SEETHING AT COLUMBIA
At Columbia College Chicago, administrators recently announced that enrollment had dropped by 300 students, and immediately implemented a wage freeze.
The college’s founding mission states that the majority of faculty members will be part-time, with one foot on campus and another foot in their respective professions.
But since fall 2010, senior adjuncts with up to 20 years’ teaching experience at Columbia have complained to P-fac, the part-time teachers’ union, about losing classes. Some have seen their teaching income shrivel by two-thirds.
The college is ridding itself of experienced adjuncts, who earn up to $4,700 per semester for each course, and bringing in less-experienced adjuncts at $1,500.
P-fac’s feisty new leadership, elected by an overwhelming majority and record voter turnout in 2010, replaced a sclerotic steering committee that enjoyed a cozy relationship with the provost’s office.
Previous union leaders routinely renewed toothless three-year contracts that provided no job security, and preferred to meet secretly to make deals with administrators.
NEW BLOOD
All that has changed under P-fac President Diana Vallera and the new steering committee.
The union has organized an informational picket line, a member rally, and a petition drive. Union leaders formed a local chapter of the American Association of University Professors and hosted an AAUP Illinois meeting in October.
P-fac has been locked in contract talks with Columbia for almost two years with little progress. The union is seeking health insurance, transparent evaluations, and contract language ensuring adjuncts can no longer be fired at a department chair’s whim.

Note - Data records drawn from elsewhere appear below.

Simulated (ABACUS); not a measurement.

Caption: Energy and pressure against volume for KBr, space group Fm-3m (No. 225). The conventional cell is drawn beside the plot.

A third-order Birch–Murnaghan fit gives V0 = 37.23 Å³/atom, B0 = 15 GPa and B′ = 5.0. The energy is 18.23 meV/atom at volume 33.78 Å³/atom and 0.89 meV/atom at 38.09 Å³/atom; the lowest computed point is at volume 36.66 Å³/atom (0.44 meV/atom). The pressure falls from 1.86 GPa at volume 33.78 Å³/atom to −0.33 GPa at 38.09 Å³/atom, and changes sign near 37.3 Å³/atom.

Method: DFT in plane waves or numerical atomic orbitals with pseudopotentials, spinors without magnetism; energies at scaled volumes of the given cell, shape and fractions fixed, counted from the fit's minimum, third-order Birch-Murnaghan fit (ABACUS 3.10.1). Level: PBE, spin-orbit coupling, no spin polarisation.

Many grievances have been filed, as well as an NLRB charge alleging more than 30 unfair labor practices. In September, the NLRB regional office issued a complaint against Columbia, alleging bad-faith bargaining, coercion of employees, and interference in union activities.
The case is heading to a Labor Board trial in February.
Vallera said, “It’s unfortunate that Columbia College has chosen to spend more of the college’s revenues trying to excuse its bad behavior rather than settling the charges brought against it by the U.S. government.”
Nancy Traver teaches journalism at Columbia College and is publicity chair for P-fac.